For the last 5 months, SANDAG has been publishing their crime incident data to the web. The file they publish only stores the last 180 days, and it is a bit hard to find, so we’re archiving the files to our data repository .
Here is an interactive data application that explores how crime incidents vary over the day of week and time of day. In the checkbox below, select one or more crime types, and the heatmap will show the relative intensity of those crime types over day of week and time of day.
There many interesting patterns here, some you would expect, some you might not:
Things you might expect:
- DUI and Drugs violations are primarily committed in the evening and early mornings on weekends.
- Assaults are most frequent in the late evenings and early mornings on weekends.
- Vehicle theft and break-ins are committed in the dark.
- Burglary is committed during the day, while people are at work.
There are also a few interesting surprises:
- Sex crimes, which are mostly prostitution, peak on Thursday evenings.
- Homicides are spread throughout the week. Rather than being tied to nightlife.
- Fraud occurs almost entirely at noon or midnight. This is almost certainly a data-collection issue, not the actual time the crimes occurred.
- Weapons violations, however, are primarily in the middle of the week.

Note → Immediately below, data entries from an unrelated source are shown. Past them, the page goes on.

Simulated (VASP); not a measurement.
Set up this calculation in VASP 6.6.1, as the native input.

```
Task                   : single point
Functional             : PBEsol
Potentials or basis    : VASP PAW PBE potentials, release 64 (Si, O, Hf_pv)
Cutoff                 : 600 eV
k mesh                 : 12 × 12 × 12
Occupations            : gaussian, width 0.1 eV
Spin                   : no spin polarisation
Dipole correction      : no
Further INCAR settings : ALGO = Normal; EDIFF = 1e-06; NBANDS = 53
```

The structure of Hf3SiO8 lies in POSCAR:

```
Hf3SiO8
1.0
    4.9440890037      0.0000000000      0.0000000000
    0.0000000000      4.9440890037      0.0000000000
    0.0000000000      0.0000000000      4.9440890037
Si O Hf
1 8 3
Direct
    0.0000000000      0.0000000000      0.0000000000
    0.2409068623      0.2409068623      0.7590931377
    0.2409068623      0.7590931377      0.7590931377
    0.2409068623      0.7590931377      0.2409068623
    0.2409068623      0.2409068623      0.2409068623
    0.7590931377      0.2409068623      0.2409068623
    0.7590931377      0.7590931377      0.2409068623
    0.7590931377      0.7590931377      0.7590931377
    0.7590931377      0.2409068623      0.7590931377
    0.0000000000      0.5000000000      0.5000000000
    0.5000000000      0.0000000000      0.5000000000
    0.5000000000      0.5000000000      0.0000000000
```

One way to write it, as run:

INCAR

This sort of heatmap is a really powerful way to visualize complex relationships quickly, although it also hides a lot of other interesting features. For instance, crime varies considerably by location, so a valuable extension of this analysis would be to include checkboxes for selecting neighborhoods.
This application was built using R and Shiny. If you’d like to learn to develop this sort of application for your own site, the Library is considering running a training class. If you are interested, let us know.
For the last few months, a team of geography students at SDSU have been working with the crime data provided by the Library, producing analyses and visualizations of the data.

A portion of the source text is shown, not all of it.